London likes New Zealand teachers - and, as most young New Zealanders like to travel, it seems the ideal solution for schools desperate for staff. These young travellers sign up with agencies and go supply teaching, many of them ending up in schools that are difficult to staff. On returning home, they talk enthusiastically about their experiences, but they also bring with them disturbing messages about British schools.
They like the diversity and the variety. They enjoy contact with students from a mixture of cultural and ethnic backgrounds, especially if they have already travelled to some of the countries these students come from. They also enjoy trying out an assortment of schools from many parts of London. They grow in confidence when forced to deal with classroom situations likely to be more challenging than any they would face in New Zealand. And London is a great launching pad from which to see the rest of the world.
New Zealand teachers go overseas to gain experience, earn good money and travel the world. But some of those coming back talk with sadness about some of the schools they spend time in, and with frustration about their inability to make a difference. They say they have been given no chance to show what good teachers they are.
If you ask them to describe what they regard as a good day's supply teaching, they say it is when you can get the students to sit down and be quiet, and there is just a faint possibility that you might teach them something that will be of use to them.
A "typical" day is one of surviving, with not too many interruptions, not too many students swearing at you, not too many mobile phones going off, not too many other classes being interrupted, and not too many students storming out of class.
A "bad" day is one during which someone - sometimes the teacher - gets hurt in class. New Zealand teachers ask how British teachers in such schools survive. They see that many are middle-aged or older, and they see the high turnover of young teachers. They note that British teachers are doing the best they can in difficult circumstances, and they admire the commitment of teachers who work themselves to exhaustion to give their students a chance in life. They find themselves in schools that provide stability for children within communities that are being ripped apart by crime and drugs.
They return with real sympathy for London children. It is a shock to arrive at a school that feels like a prison: locked doors, three-metre-high wire fences and almost completely covered in concrete.
New Zealand supply teachers must quickly come to terms with children who have been brought up in a true urban jungle. And they note the lack of outdoor activities. Ask any young New Zealander with experience of teaching in London what changes would make the city children happier and easier to teach, and you will be told to get a bit more sunshine into schools, get rid of some of the concrete and put in a couple of green playing fields.

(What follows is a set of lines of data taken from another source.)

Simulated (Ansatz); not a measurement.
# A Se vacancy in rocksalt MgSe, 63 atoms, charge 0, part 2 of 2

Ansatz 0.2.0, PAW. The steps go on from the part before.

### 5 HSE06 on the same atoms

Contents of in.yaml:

London children lose their innocence much quicker than children here. The environment in which they grow up makes them more difficult to teach, but makes it more vital that they are well taught. Supply teachers from New Zealand do their best to meet that challenge, but all they can do is plug the gaps with the best intentions, with an eye on preserving their own personalities and sense of self-worth.
Britain needs our young teachers, and principals such as myself encourage those who go off on their "overseas experience". We know they will return wiser, more experienced and with their classroom management skills tuned. We know they will be excited by London. But it can also become a stressful and grey place when you are not used to being surrounded by millions of people. That takes its toll when you are used to sun, the outdoors, sandy beaches, clean air, and a much more relaxed way of life. Nearly all young New Zealand teachers who go to London come home again. And, fortunately, most of them return home to teach.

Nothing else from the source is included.